Editor: Camera Path Editor ()
The Camera Path Editor allows you to edit camera paths defined by a number of keyframes. To get started, choose Camera Path from the Project > Create Object... menu and click on the Camera Path Editor button of the new camera path object. The editor will appear and automatically open an additional viewer.
Figure 1: Control panel of the camera path editor. The arrow shaped control buttons can be used to play forward and backward, to jump from keyframe to keyframe, or to step frame by frame. When the editor is off, the camera path provides a time port. The original viewer (viewer 0) is the camera view, i.e., it shows the same as if you were looking through the camera, while the additional viewer will show you all of the keyframe cameras from a bird's eye view. In order to start your camera path, choose an appropriate view in the original viewer (see Section "Viewer Window" to learn how to do that) and click on the add button. Your first keyframe has been saved. The time slider should contain one red line and it should have advanced to 10. Now change the view in the original viewer and click on add again. A second keyframe appears and so on.

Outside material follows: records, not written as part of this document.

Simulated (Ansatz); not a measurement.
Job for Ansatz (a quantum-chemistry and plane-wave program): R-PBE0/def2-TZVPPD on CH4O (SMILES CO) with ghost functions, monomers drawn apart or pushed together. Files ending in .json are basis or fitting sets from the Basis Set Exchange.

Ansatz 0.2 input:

Figure 2: The camera path is shown in an extra viewer. You can click on a keyframe and modify the camera. The changes will be displayed in the original viewer simultaneously. The reddish icon represents the current camera. In general this is not a keyframe but an interpolated camera. Once you have played your camera path using the play button, you may continue adding keyframes by simply typing the time for the new keyframe into the text field or by moving the slider and then clicking add. Note: The original view will not be changed when the slider is moved or the text in the text field is changed.
To change the time of a keyframe, jump to this frame, click on remove, type in the new time, and click on add again.
If you want to have a constant camera velocity on its path, press the const velocity button. Depending on the distances between the camera positions at the keyframes, the keyframe times are changed to be equidistant between camera positions.
Caution: Pressing the circular path button will create a new camera path and destroy the old one. The new camera path lies on a circle around one of the major axes with the center at the point the camera in the original window is looking at. The radius is determined by the distance of the camera position and the point the camera looks at.